This flat trend does not seem to be limited to translucent lines of sight. In a previous work (Gandilo et al. 2016), the BLASTPol collaboration already observed a flat spectrum between 250 and 850 microns in the high-density regions (N_H ≃ 2 × 10²² cm⁻², corresponding to A_V = 5–10) of the same cloud, heated by the interstellar radiation field (G₀ = 1). At even higher column densities, using airborne observations of dust polarized emission in dense regions (among them M17 and M41), Hildebrand et al. (1995) found a maximal polarization fraction at 100 μm of 9% (for the 99 percentile) for a range τ_{100 μm} = 0.02–0.2 of the dust optical depth (or equivalently a range 5–50 in A_V). A polarization fraction of 9% is obtained with a radiation field G₀ ~ 10 for model D, and with G₀ ~ 100 for model A, which is not unrealistic as those observations were focused on bright regions. This peak of P∕I at 9% at 100 μm is also not so far from what is observed at 353 GHz (850 μm) at the same column densities (Planck Collaboration Int. XIX 2015), and does not therefore exclude the possibility of a flatness of the P∕I spectrum from the far-infrared to the millimeter.
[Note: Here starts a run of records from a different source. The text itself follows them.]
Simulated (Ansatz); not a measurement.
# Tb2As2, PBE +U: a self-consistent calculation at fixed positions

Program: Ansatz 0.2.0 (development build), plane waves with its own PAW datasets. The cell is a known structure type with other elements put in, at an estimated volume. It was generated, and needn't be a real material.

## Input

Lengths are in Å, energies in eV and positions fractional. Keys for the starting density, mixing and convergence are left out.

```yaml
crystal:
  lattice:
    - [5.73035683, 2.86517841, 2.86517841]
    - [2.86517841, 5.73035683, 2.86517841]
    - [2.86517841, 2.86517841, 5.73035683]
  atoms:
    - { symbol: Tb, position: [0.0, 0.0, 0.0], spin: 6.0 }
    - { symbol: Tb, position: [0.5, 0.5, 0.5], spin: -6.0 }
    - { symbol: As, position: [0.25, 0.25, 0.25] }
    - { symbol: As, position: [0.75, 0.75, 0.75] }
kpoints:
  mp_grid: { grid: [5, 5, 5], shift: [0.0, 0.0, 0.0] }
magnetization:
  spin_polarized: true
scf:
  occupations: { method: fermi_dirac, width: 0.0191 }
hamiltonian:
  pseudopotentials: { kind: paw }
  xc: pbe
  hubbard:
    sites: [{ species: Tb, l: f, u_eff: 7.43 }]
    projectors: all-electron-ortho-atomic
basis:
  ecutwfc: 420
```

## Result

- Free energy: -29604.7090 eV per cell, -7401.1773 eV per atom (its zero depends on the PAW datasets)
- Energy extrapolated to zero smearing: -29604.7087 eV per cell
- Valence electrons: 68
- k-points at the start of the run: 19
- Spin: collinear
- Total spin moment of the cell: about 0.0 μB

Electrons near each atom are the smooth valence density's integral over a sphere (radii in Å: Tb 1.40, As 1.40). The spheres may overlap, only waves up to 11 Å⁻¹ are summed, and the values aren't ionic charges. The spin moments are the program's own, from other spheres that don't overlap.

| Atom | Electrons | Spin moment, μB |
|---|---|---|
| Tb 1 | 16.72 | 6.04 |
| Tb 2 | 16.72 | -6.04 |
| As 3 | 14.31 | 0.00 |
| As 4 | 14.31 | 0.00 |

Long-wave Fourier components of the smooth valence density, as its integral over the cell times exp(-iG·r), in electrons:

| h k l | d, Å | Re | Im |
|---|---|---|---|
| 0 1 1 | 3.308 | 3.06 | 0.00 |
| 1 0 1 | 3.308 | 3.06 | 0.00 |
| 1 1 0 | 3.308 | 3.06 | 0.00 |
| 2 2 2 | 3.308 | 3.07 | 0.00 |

In the frame of the astrosilicate-graphite model of Draine & Hensley (2013), the slightly decreasing trend of P∕I with the wavelength has been interpreted as an indication of magnetic dipole emission from iron nano-domains embedded in the silicate matrix. In our models, the polarization fraction in emission P∕I decreases with the wavelength because the astrosilicate population has a much steeper spectral index (β = 2) than the a-C population (β ~ 1.5), that is not compensated by the lower astrosilicate temperature.

More generally, a dust model with a single (or dominating) homogeneous dust population at thermal equilibrium will have a flat P∕I spectrum. In a dust model with two populations of large grains, the decrease of P∕I with λ in the submillimeter may indicate that the population with the highest spectral index is more polarizing (that is, better aligned or intrinsically more polarizing) than the one with the lowest spectral index, akin to the case in all our models. A flat spectrum would indicate that both populations have the same flat spectrum (that is, the same constant P∕I) and different spectral indices, or different flat spectra (that is, different constant P∕I) but the same spectral index. After Ashton et al. (2017), our modeling also confirms that the flatness of the P∕I spectrum in the far-infrared probably indicates that the equilibrium temperature of the aligned population does not differ too much from the equilibrium temperature of the unaligned population, unlike models where only silicates are aligned.

All these observations in translucent lines of sight and dense clouds go against the natural predictions of most dust models, which were designed for the diffuse ISM and based upon two separate dust populations of large grains with distinct optical properties and alignment efficiencies, like carbon and silicate grains. In the following section, we discuss some hints on the composition of dust grains in translucent lines of sight, and how they will need to be related to the evolution of dust properties from the diffuse to the dense ISM.

Fig. 15 Polarization fraction P∕I in emission for models D (solid) and A (dot-dashed), for various ISRF intensities G0. The spectral shape of the radiation was not changed, just the scaling factor G0, as indicated.Data points combine Planck (λ ≥ 850 μm, Planck Collaboration Int. XXII 2015) and BLASTPol (λ ≤ 850 μm, Ashton et al. 2017) observations, normalized at 850 μm. We cut our spectrum at 5 cm because of the rising contribution to Iν(λ) of the thermal emission of PAH and other components not modeled here (synchrotron emission, anomalous microwave emission, see Planck Collaboration Int. XXII 2015).

7.4 Can we constrain the shape and composition of aligned grains?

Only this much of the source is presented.